Joe Sharkey on “The Most Harrowing 30 Minutes of My Life”

Travel Blog  •  Jim Benning  •  10.03.06 | 2:36 PM ET

Incredibly, New York Times reporter Joe Sharkey was aboard the corporate jet that collided with a Boeing 737 over the Amazon on Friday. The plane he was on landed safely, but the 737 crashed, killing all 155 people aboard. In today’s New York Times, Sharkey recalls the collision and the events that ensued, including an emergency landing in the middle of the rainforest. It’s a riveting account—the kind of frightening tale few people survive to tell. “With the window shade drawn, I was relaxing in my leather seat aboard a $25 million corporate jet that was flying 37,000 feet above the vast Amazon rainforest,” he writes near the top of the story. “The 7 of us on board the 13-passenger jet were keeping to ourselves. Without warning, I felt a terrific jolt and heard a loud bang, followed by an eerie silence, save for the hum of the engines. And then the three words I will never forget.”

He continues:

“We’ve been hit,” said Henry Yandle, a fellow passenger standing in the aisle near the cockpit of the Embraer Legacy 600 jet.

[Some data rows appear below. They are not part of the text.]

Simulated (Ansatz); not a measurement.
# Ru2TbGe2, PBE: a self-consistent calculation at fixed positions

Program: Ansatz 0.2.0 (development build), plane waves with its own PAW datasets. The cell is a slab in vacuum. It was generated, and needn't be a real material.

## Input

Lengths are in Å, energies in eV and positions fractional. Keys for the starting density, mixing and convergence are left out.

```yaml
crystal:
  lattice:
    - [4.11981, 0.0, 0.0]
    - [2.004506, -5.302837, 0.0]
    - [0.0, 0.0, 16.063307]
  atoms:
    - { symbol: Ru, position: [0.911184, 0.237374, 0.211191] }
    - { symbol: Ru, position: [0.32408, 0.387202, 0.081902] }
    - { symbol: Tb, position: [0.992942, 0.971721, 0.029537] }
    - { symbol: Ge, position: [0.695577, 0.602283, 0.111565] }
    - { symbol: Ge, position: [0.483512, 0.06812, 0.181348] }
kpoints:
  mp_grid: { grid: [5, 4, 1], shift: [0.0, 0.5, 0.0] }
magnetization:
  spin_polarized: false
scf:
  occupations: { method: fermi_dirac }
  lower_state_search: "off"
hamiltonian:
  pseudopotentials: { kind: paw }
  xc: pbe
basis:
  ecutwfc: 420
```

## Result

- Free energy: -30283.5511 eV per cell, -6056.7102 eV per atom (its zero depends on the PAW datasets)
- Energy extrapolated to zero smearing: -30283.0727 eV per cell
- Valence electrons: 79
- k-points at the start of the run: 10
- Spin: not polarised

“Hit? By what?” I wondered. I lifted the shade. The sky was clear; the sun low in the sky. The rainforest went on forever. But there, at the end of the wing, was a jagged ridge, perhaps a foot high, where the five-foot-tall winglet was supposed to be.

And so began the most harrowing 30 minutes of my life. I would be told time and again in the next few days that nobody ever survives a midair collision. I was lucky to be alive—and only later would I learn that the 155 people aboard the Boeing 737 on a domestic flight that seems to have clipped us were not.